Menut: coin from Kingdom of Valencia (Spain)

MENUT: COIN OF VALENCIA (SPAIN)

Menut, 1667-1699: Kingdom of Valencia (Spain)

Menut (dinero menut), 1667-1699: Kingdom of Valencia (Spain)

Ruler: Charles II of Spain (Carlos II El Hechizado) — the last Habsburg ruler of the Spanish Empire.

The year indicated on the coin is completely lost.

Stylized plant ornament (flowering tree) inside a beaded circle — so called in Latin "Arbor ad modum floris" (the traditional heraldic symbol of Valencia).

Portrait of King Carlos II.

More than 90% of obverse and reverse legends are lost: "VALENCIA ..." and "CAROLUS II REX".

For several centuries in a row, the Kingdom of Valencia issued dinero with an almost unchanged design as a whole: only the names of other monarchs were indicated (but today almost all coins of this type have practically lost the legends) and slightly different busts of the rulers were depicted (but with the then completely imperfect technique of performing images on small coins, and again due to the poor state of preservation of similar coins, most of these busts are very similar to each other). To be honest, it is very easy to confuse some of the menut varieties: I admit that this coin may be misidentified...

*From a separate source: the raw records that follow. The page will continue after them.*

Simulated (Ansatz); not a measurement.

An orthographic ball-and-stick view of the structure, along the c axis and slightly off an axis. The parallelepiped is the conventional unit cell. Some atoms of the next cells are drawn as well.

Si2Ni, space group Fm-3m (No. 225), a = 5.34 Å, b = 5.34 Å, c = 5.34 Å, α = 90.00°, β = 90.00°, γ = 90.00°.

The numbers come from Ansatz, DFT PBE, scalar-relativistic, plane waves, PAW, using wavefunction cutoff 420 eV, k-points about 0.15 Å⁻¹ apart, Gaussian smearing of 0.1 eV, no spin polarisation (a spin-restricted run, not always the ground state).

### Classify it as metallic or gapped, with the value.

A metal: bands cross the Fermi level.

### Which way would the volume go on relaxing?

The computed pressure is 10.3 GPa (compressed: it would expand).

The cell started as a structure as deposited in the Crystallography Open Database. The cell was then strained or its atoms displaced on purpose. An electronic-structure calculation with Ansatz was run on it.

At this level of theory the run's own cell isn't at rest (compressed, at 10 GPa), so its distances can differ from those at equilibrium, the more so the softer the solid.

  • Silver (billon): 15 mm - 1.15 g
  • Reference price: 10$

COIN MENUT — WHERE & WHEN (coins catalog: by names & emitents)
  1. KINGDOM OF VALENCIA, SPAIN (13th-17th centuries): menut (dinero) = 1/18 real = 1/240 libra as conventional, accounting monetary unit

MENUT (menudo, dinero manut / menudo) as coin name.
Menut or menudo is a small billon and copper coin of the Kingdom of Valencia, issued from the 13th to the 17th century (approximately: somewhat contradictory data are given in various numismatic catalogs).
The name of the coin menut translated from the Catalan language (used in Valencia and Barcelona) means "small".
In general, the coin was called Dinero Menut or Dinero Menudo ("small dinero"). However, the term "menut" (sometimes: "menudo") is also used among numismatists.
It is quite easy to distinguish menut from other Spanish dinero: all of them contain a portrait of the king and a characteristic floral ornament (so-called, in Latin, "arbor ad modum floris" — "flowering tree"). Both images were contained within circles lined with beads/peas, outside of which was placed the legend: the name of the ruler and the inscription "VALENCIA".
In the Italian medieval states (Genoa, Sardinia...) there was also a similar coin — the minuto ("Denaro Minuto").